Monday, August 25, 2008

Rose-coloured Reviews Neon Bible by The Arcade Fire

Writers are obsessive creatures, many of them (us?) worse than footballers with their lucky rabbits and left-shoe-firsts. I've seen many acknowlegements pages that thank a particular brand of pen, a restaurant owner, someone who leant the author a lucky sweater--anything in the writing environment that seems like it might have leant a charm to the process. Nothing is so common among these gratitudes to atmospheres as those to bands and albums listened to obsessively in the background while typing. The repeat button is a creative security blanket, and unlike a hunk of fur or crossed fingers, music is at least good company.

I say that all by way of making myself feel better about the fact that it's a strange day in 2008 if I don't listen to Intervention by The Arcade Fire six or seven times. I'm a sucker for the strings and the soar, the intensity of Win Butler's histrionic vocals, the organ music... That is perhaps my perfect song.

I know, I know, I like a lot of schlock (full disclosure: the symmetrical purchase to Neon Bible in the twofer record-store deal was Metro Station by Metro Station). But I think I can recognize the good stuff when I hear it, and Arcade Fire seems to me to be making sonically complex, lyrically fascinating songs.

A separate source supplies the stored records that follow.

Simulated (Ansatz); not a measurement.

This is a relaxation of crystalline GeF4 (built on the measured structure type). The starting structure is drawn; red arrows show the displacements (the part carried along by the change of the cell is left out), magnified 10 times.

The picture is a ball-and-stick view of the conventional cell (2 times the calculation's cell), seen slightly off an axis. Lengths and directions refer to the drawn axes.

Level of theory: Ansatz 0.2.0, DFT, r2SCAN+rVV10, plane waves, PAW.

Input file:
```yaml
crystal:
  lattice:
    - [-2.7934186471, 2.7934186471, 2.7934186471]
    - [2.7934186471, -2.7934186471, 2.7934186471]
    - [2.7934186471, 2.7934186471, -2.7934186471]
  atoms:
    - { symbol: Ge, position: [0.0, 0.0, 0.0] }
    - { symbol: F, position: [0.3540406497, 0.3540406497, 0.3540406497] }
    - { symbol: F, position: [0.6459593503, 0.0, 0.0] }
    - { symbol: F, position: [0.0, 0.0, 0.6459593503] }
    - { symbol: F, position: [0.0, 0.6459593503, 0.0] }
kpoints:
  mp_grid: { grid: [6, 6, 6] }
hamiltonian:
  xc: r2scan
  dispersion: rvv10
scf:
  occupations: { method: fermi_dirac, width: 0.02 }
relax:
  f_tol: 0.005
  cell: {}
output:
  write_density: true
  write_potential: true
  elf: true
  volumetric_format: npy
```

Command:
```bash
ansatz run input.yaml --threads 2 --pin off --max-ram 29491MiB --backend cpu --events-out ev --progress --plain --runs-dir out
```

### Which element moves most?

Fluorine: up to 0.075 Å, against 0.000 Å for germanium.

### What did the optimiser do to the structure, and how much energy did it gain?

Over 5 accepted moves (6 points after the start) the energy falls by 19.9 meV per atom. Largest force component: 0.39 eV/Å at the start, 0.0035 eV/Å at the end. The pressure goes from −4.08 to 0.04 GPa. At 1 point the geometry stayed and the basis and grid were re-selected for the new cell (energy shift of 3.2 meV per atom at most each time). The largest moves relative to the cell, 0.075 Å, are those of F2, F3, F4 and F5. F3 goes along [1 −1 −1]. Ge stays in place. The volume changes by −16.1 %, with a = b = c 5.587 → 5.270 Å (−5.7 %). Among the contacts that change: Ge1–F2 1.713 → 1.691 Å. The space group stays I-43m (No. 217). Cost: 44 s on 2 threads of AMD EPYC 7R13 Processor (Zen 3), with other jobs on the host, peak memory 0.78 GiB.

Some people find this band a little intense, and I believe Sasha Frere Jones thinks they're one of the whitest bands ever (not touching that one)--so, not for everyone? And if you don't like their music, I imagine you're *really* dislike it: Arcade Fire are notable as much earnestness of message as they are for pyrotechnics of medium; the vocalists tell stories and embody characters within them, and those characters believe their stories. If you dig that sort of thing, this is a nice change from pop music (ie., Metro Station), who only ever embrace sincere emotion for romantic ("Kelsey, I'd swim the ocean for you / the ocean for you / the ocean for you / Oh, Kelsey") or erotic ("I know you're dying / to take off your clothes") declarations.

Arcade Fire has a much much wider range of material. Their last album, Funeral seemed to me to about the dreamspace of the suburbs, the fantasies and nightmares of snowdays and boiling kettles, lonely children and lonely marriages. It was fascinating to see them build a world with these songs--Funeral is not a concept album, it's not a linked narrative, but it is a creation larger than the individual songs. After you listen to the whole of it, you feel of that place, and partways in it.

*Neon Bible* really does take on the bible and relgion, particularly revivalist (is that a word? I'm trying to write this review with as little recourse as possible to outside opinions) Christianity, throughout the ages. One of the best pieces on the album is (Antichrist Television Blues) (no, I don't know why the title is in parentheses). It's the fairly straightforward story of a guy who hates working downtown parking cars and wants to serve God, so he grooms his young daughter as a singer of religious songs. She is successful, and he gets what he wants (whatever that is.) You feel like this is character who told himself lies and believed them, who really never got the exploitation in one he did, until the last line of the song, where he snaps, "So tell me how am I the Antichrist?" Like the endings of all my favourite short stories, this song ends with insight into both what came before and what might come next, but not nearly enough to feel you've got it fully nailed down.

Some of the less rocking songs are a bit dirgelike, and I actually dislike the first single, Black Mirror (I *think* it's the first single). They do better on the soaring line than the sinking one, I can't really repeat that enough. But they do do dreamy pretty well in most cases, though you have to listen a number of times to really get it (the title song) or perhaps never will ("Windowsill"). The music is still hyponontic, even when the song doesn't make *total* sense.

Even when they don't make sense, the lyrics are still strangely effective at being affective ("We can reach the sea / they won't follow me"--what sea? who are they? why would they follow you? Well, I guess I'm into it now). For me, despite the strings and the soar, it is the lyrics that puts *Neon Bible* above the merely very cool. But I do think it's that, too (organ music? hooray!)